8 minute read

This is the third in a series of four blog posts introducing the different parts of the Ontogen version control system and the ideas behind it:

  1. Introducing Ontogen
  2. Ontogen’s Versioning Model
  3. Ontogen’s Repository and Service Model
  4. Ontogen Configuration with Bog

After examining the PROV-based og:SpeechAct and og:Commit model in the previous article, we will now focus on the structure of an Ontogen repository.

Isolated history graph

As we saw in the last article, Ontogen’s version history is based on so-called og:Propositions, which are implemented as RDF Triple Compounds. These propositions form the foundation for the Ontogen speech acts and commits, which represent the actual versioning information. A particular challenge in implementing a version control system for RDF is the question of how to store this versioning information in relation to the actual data.

A distinctive feature of storing versioning information in Ontogen is the strict separation between the actual data and the versioning artifacts. Similar to file-based version control systems like Git, where the version history is encapsulated in a hidden .git directory, Ontogen stores all versioning information in a separate graph, the so-called og:History graph.

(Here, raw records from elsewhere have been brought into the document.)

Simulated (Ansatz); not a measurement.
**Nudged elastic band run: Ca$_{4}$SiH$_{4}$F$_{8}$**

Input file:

This history graph stores the proposition compounds with the RDF-star statements and the assertions of all higher-level resources such as speech acts and commits. This approach ensures that the actual data of the RDF dataset remains completely free of version control artifacts.

The implementation is achieved through the use of RDF-star and the RTC vocabulary. We use the inverse rtc:elements property of the rtc:elementOf property and store the RDF-star assertions as “unasserted” in the history graph. This means that the actual assertions in the history graph are not restated, but only annotated.

Another advantage of this approach is that we save at least a little storage space: the statements are asserted only once in the graph with the version-controlled user data, while they appear in the history graph merely as quoted triples. This prevents additional duplication that would occur with “asserted” RDF-star annotations, where the statements would need to be stored again as regular RDF triples in the history graph. (Due to the identity properties of propositions, where identical statements coincide, at least some propositions can generally be saved in individual cases when identical statements are repeated in speech acts.)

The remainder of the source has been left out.